Mistakes and Misinterpretation, Reconsidering Austen

Dear Henry,

I have noticed that it is easy to decide you know someone, just because you have read their works.

For example, I had always considered Jane Austen to have been someone who had lead a secluded and sheltered life.

That view was challenged by a recent article in the Washington Post.

Oddly the article didn't reveal any new secrets about her life. It did cast the facts in a different light.

For example, her father supplemented his income by running a small boarding school for boys in their home.  I knew that, of course, but, it never occurred to me, until the Post pointed it out, that this situation alone would have ensured that Jane Austen was far from the sheltered homebody she has been portrayed.

Another example of her worldliness would have been acquired while living at Bath England.  The resort town of Bath was, during her lifetime, quite a fashionable and popular place to live. There would have been a thriving social scene.

Jane Austen knew what the world offered and still chose to obey society's rules and really, for all my time spent in rebellion, I admire this about her.

Jane Austen's ability to live within societies dictates, despite her exposure, reminded me of a story I read about Joan Didion.  During a dinner party at her house, Joan was forced to ask a couple of guests to leave because of their illicit drug use.  When the guests told her that she didn't know what she was missing, her response was "Yes I do".
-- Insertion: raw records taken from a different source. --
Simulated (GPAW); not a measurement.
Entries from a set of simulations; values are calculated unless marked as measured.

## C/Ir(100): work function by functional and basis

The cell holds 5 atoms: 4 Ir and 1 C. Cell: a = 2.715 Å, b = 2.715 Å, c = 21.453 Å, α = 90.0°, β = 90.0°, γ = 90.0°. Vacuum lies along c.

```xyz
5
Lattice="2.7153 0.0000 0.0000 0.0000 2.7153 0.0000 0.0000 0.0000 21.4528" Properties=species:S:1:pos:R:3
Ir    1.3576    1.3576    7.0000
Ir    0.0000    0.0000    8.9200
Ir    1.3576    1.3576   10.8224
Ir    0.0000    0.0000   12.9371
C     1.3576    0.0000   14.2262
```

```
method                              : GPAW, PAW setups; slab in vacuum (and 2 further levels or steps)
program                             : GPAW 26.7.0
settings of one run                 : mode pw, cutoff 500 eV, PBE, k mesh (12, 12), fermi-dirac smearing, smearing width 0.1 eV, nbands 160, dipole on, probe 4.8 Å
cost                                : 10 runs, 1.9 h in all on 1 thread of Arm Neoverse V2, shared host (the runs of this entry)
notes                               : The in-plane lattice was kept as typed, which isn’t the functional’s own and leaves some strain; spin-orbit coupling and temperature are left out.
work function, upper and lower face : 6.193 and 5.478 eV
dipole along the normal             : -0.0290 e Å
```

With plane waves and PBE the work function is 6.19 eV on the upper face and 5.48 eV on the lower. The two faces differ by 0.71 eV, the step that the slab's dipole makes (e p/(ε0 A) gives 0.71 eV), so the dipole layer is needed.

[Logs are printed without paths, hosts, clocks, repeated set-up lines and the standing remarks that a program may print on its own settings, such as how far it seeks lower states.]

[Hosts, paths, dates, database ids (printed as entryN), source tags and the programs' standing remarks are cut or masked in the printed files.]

I think that one of the reasons we don't see the worldly side of Jane Austen is because most of her letters were destroyed or censured.  It seems her sister Cassandra was afraid of the impression some of her comments would give.  I wish we could have read what she really thought.

I begin to believe, after the Post article and especially after reading that her letters were censored, that Jane Austen was far from sheltered and truly did know the world, but chose to live within the framework that she was born into rather than pushing against the system.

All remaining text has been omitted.